I'm working on a problem where I want to stack time series recorded at different locations and extract the coherent signal. The heavy lifting is done in C, with a Python wrapper to provide a more friendly interface. I've reached the point where I am satisfied with the theoretical correctness of the algorithm and would like to optimise it as much as possible. I understand enough C to write something that works and is parallelised with openMP, but not much beyond that.
Optimisation of the problem is important as I am dealing with large datasets - up to 200 time series to stack, sampling rates up to 1000Hz, order of months to years of recordings. Processing can run into the days to weeks with reasonable computational facilities. I am running this stacking step on chunks of the continuous time series as to not swamp memory.
I have a few questions:
Is there anything obvious I am missing that will help (optimisation through the compiler, streamlining the algorithm)?
The most significant gain made so far was with the optimisation flag -Ofast - I have read around and just wanted to understand a bit more why this is faster and whether it is 'safe' for my purposes?

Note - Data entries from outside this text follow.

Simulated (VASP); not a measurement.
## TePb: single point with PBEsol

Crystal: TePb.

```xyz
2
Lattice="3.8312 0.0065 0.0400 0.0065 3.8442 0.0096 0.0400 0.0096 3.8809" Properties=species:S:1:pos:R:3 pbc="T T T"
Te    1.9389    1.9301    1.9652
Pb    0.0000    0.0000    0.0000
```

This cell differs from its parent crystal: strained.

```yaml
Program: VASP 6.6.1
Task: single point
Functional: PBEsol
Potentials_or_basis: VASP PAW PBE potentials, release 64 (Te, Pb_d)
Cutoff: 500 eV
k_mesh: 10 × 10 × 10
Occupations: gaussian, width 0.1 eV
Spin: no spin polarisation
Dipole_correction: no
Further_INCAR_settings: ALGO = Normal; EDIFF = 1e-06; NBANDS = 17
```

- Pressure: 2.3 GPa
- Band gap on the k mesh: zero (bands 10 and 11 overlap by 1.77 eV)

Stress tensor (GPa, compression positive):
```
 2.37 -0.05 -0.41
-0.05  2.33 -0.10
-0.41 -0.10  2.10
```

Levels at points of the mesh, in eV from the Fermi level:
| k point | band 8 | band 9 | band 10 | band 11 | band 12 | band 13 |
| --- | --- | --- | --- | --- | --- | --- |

Where (beyond trawling through SO) should I look to learn more about this sort of problem? I have other problems in my research that I would like to tackle by using C!
Algorithm
I am stacking the time series from each location continuously through time in a 3-D gridded volume. Once the full stack is finished for a given cell I need to exponentiate the result and normalise by the number of contributing time series.
#define MAX(a,b) (((a)>(b))?(a):(b))
EXPORT void migrate(double *sigPt, int32_t *indPt, double *mapPt, int32_t fsmp, int32_t lsmp, int32_t nsamp, int32_t nstation, int32_t avail, int64_t ncell, int64_t threads)
{
double *stnPt, *stkPt, *eStkPt;
int32_t *ttpPt;
int32_t ttp;
int32_t to, tm, st;
int64_t cell;
#pragma omp parallel for private(cell,stkPt,eStkPt,ttpPt,st,ttp,tm) num_threads(threads)
for (cell=0; cell<ncell; cell++)
{
stkPt = &mapPt[cell * (int64_t) nsamp];
eStkPt = &mapPt[cell * (int64_t) nsamp];
ttpPt = &indPt[cell * (int64_t) nstation];
for(st=0; st<nstation; st++)
{
ttp = MAX(0,ttpPt[st]);
stnPt = &sigPt[st*(fsmp + lsmp + nsamp) + ttp + fsmp];
for(tm=0; tm<nsamp; tm++)
{
stkPt[tm] += stnPt[tm];
}
}
for(tm=0; tm<nsamp; tm++)
{
eStkPt[tm] = exp(stkPt[tm] / avail);
}
}
}
I am currently compiling with:
gcc -shared -fPIC -std=gnu99 ./source.c -fopenmp -Ofast -lm -o ./output
I have read:
What GCC optimization flags and techniques are safe across CPUs?
among others. Apologies if I am repeating a question/my question is poorly defined.